Run description: Aggregation of crowdsourcing results by first filtering out suspected random votes, choosing the vote made by the least random worker and rank by probability that is the correct outcome.
Run description: Aggregation of crowdsourcing results by first filtering out suspected random votes, using simple mle to determine which label is supported by the most evidence from ethical workers, and rank by probability that is the correct outcome.
Run description: We used a game to collect relevance judgements between paragraphs of the web pages and topics. CrowdFlower was only used to direct worker attention to our off-site game.
Run description: Total cost $133. A total of 6875 image judgments. Total time taken to gather judgments ~3 hours. 23 different gold standards used. 35% of the hits presented to workers were gold standards.
Run description: Mechanical Turk, with 5 documents per HIT. Quality control question per document, asking to choose between 2 sets of keywords that best describe the document, besides control of minimum time spent per document. Relevance asked with a 3-point graded scale.
Run description: Mechanical Turk, with 5 documents per HIT and topic terms highlighted inside documents. Permissive Quality control question per document, asking to choose between 2 sets of keywords that best describe the document, besides control of minimum time spent per document. Relevance asked with an unbiased slider from bad to good document, providing a direct ranking and from which binary labels can be computed.
Run description: Mechanical Turk, with 5 documents per HIT. Restrictive quality control question per document, asking to choose between 2 sets of keywords that best describe the document, besides control of minimum time spent per document. Relevance asked with a biased slider from bad to good document, providing a direct ranking and from which binary labels can be computed.
Run description: GetAnotherLabel software splitting the topic set in hard and easy topics (according to wordnet), using just the best workers per topic subset.
Run description: All labels collected by a single human individual with a home grown relevance assessing platform designed for the TREC Crowd Source track. Because of bugs and topic misunderstandings, some topics were judged more than once and the last collected judgments were submitted. (This description is for run UWatCS1Human.)

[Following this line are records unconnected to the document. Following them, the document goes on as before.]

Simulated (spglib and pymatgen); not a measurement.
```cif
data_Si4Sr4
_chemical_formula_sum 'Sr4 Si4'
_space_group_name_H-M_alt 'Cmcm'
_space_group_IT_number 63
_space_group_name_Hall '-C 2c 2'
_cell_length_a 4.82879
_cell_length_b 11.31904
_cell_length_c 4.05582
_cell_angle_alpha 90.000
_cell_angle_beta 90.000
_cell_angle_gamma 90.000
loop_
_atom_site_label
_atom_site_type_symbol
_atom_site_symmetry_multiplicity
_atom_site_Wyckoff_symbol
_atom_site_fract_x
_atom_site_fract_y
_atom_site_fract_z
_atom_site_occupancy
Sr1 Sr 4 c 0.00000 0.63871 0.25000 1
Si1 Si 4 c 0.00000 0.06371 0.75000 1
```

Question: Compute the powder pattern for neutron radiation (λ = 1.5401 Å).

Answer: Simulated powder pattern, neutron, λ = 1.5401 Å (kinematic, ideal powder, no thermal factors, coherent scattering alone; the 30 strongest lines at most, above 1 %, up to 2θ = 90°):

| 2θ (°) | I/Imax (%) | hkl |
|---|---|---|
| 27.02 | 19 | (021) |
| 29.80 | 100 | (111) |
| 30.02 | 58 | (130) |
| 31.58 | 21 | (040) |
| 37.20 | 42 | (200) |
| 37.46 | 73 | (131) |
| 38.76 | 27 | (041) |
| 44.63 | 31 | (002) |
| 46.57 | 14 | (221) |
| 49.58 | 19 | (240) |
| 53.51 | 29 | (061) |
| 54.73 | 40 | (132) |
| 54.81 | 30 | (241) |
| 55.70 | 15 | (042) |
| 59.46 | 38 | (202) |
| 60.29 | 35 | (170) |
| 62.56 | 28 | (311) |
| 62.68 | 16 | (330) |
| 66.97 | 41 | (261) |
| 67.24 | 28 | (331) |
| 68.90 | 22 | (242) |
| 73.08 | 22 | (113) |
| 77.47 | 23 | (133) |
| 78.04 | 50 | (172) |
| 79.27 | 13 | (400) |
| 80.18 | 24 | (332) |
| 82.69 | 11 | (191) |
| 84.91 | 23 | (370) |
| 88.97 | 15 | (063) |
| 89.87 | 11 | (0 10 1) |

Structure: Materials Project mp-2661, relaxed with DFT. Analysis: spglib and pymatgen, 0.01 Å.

Run description: First, we designed a job on CrowdFlower as the qualification test. Workers would be notified by email if the quality of their assignments on CrowdFlower meets our requirement. We ran the HITs on Amazon Mechanical Turk, by using a extenal webpage to load HITs. Workers were asked to give a binary label and a rank over a set. Each HIT contains 6 sets (30 documents). Some quality control measures had been taken by us. We used some aditional gold-sets to compute two kinds of scores of each assignment, workers would be notified automatically if they reached the threshold. On the contrary, they would be refused to submit the result. And the workers can review the reference answers of the gold set as instruction for further HITs. Assignments were automatically approved or rejected by our system, we collected 12000 labels in about 10 days. Workers could get $0.42 for every approved assignment.